Kbase P10481: How the primary recovery (.bi) file works
Autor |
  Progress Software Corporation - Progress |
Acesso |
  Público |
Publicação |
  28/07/2009 |
|
Status: Verified
GOAL:
How the primary recovery (.bi) file works
GOAL:
What is Undo and Redo Logging
GOAL:
What is roll-back recovery ?
FACT(s) (Environment):
All Supported Operating Systems
Progress/OpenEdge Product Family
FIX:
The following provides a detailed explanation of how the before image file works and some of the history behind it's evolution. It is as an integral part of the Progress database.
1. Introduction
This document contains a brief discussion of how the Progress database manager uses logging to achieve reliability and high performance.
2. Transactions
The transaction concept is central to the Progress database manager. A brief review is provided here as background.
Transactions are an *error handling* mechanism. They allow you to do an arbitrary amount of work and then change your mind. You can tell the system "Oops, I don't want to do this after all. Put everything
back they way it was before I started." or "OK, I'm finished now, make all my changes official". If a failure occurs before you are done, the system will automatically take away any work that is not completed and cannot be finished.
Transactions have four basic properties (the "ACID" properties):
atomicity, consistency, isolation, and durability.

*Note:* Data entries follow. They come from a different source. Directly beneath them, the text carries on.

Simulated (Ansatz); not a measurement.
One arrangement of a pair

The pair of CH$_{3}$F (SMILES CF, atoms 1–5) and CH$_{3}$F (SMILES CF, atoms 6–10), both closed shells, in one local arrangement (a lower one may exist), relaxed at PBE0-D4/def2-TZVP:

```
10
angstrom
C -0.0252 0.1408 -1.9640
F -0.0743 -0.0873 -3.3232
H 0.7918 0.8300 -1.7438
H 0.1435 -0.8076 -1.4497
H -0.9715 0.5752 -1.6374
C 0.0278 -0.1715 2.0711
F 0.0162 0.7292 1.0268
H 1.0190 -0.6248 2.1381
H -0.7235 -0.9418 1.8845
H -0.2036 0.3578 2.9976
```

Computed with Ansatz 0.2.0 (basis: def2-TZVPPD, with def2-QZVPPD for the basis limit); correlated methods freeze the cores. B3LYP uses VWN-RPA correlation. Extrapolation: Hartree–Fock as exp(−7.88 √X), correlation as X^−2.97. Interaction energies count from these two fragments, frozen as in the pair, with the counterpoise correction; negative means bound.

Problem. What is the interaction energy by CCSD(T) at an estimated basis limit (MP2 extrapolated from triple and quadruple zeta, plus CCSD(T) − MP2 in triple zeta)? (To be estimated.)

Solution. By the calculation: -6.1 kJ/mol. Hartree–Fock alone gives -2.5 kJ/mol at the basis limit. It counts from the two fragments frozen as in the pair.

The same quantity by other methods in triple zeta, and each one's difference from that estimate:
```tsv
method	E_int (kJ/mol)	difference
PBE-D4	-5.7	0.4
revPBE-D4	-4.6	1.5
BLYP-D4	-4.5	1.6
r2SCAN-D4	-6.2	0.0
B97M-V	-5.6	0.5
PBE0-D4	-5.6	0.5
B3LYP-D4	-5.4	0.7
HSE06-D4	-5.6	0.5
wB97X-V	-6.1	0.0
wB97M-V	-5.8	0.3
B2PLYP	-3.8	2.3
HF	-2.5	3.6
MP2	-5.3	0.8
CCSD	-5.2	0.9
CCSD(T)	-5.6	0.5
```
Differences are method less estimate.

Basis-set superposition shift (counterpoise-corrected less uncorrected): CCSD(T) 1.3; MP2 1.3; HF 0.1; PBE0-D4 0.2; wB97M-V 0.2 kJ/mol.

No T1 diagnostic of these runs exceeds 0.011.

These properties are closely related to each other and are briefly defined below. The transaction properties of atomicity and durability have a profound effect on the functionality of the Progress database manager and how it works.
Atomicity
Transactions frequently require making several related changes to the database. For example, to transfer money from one bank account to another, funds must be deducted from one account record and added to another. These operations must be performed as a unit. Either all the changes are made, or none of them are made.
Consistency
The consistency property says that transactions transform the database from one consistent state to another.
Isolation
Isolation means that the effects of several concurrently executing transactions are not visible to each other. The changes made by a transaction are provisional. They do not become official or permanent until the transaction ends successfully or commits. Until a transaction commits, an error will cause the changes made in that transaction to be reversed or undone.
Durability
When a transaction is committed, its effects on the database are permanent. They will not be undone even if a failure occurs. A committed transaction can only be undone by executing a second transaction that reverses the effects of the first.
3. Logging
The Progress database manager provides the transaction properties of atomicity and durability by using a technique called undo-redo logging combined with write-ahead logging. As database changes are made, notations of them are durably recorded in a sequential file called a log file. These log records can be used to undo an incomplete transaction if an error occurs and the transaction is rolled back, and to restore the database to a consistent state when a failure occurs.
In addition, the use of the undo-redo log allows the Progress database manager to store database changes in memory indefinitely, writing them to disk when it is convenient. Changes can be made in-place to the actual data and do not need to be written to disk when a transaction is committed (this is known as "deferred writes"). This allows for high performance and optimization of disk write operations. In effect, random writes can be transformed into sequential writes.
4. The Undo-Redo Log
The undo-redo log generated by the Progress database manager is called the "before-image file" or "bi file". The before-image file contains a log of all recent database changes. As transactions change the database during normal ("forward") processing, the database manager writes one or more log records describing each change to the before-image file. Although it is called the before-image file, the undo-redo log does not contain just before-images. It contains data sufficient to:
a) Undo or reverse the effects of a tra.nsaction that has not yet been committed.
b) Restore the database to a consistent state after a failure or "crash".
c) Reuse space in the log when it is no longer needed.
d) Limit the amount of data that must be processed when recovering from a failure.
Depending on the operation being performed, what is logged may be a copy of the data before it was changed, a copy of new data, a combination of the two, or some other information. There are over 50 different types of log records and each type contains different data.
Database changes are buffered in memory, in the database buffer pool and are written back to disk only when it becomes necessary to do so. Over time, the disk-resident copy of the database becomes progressively more out of date.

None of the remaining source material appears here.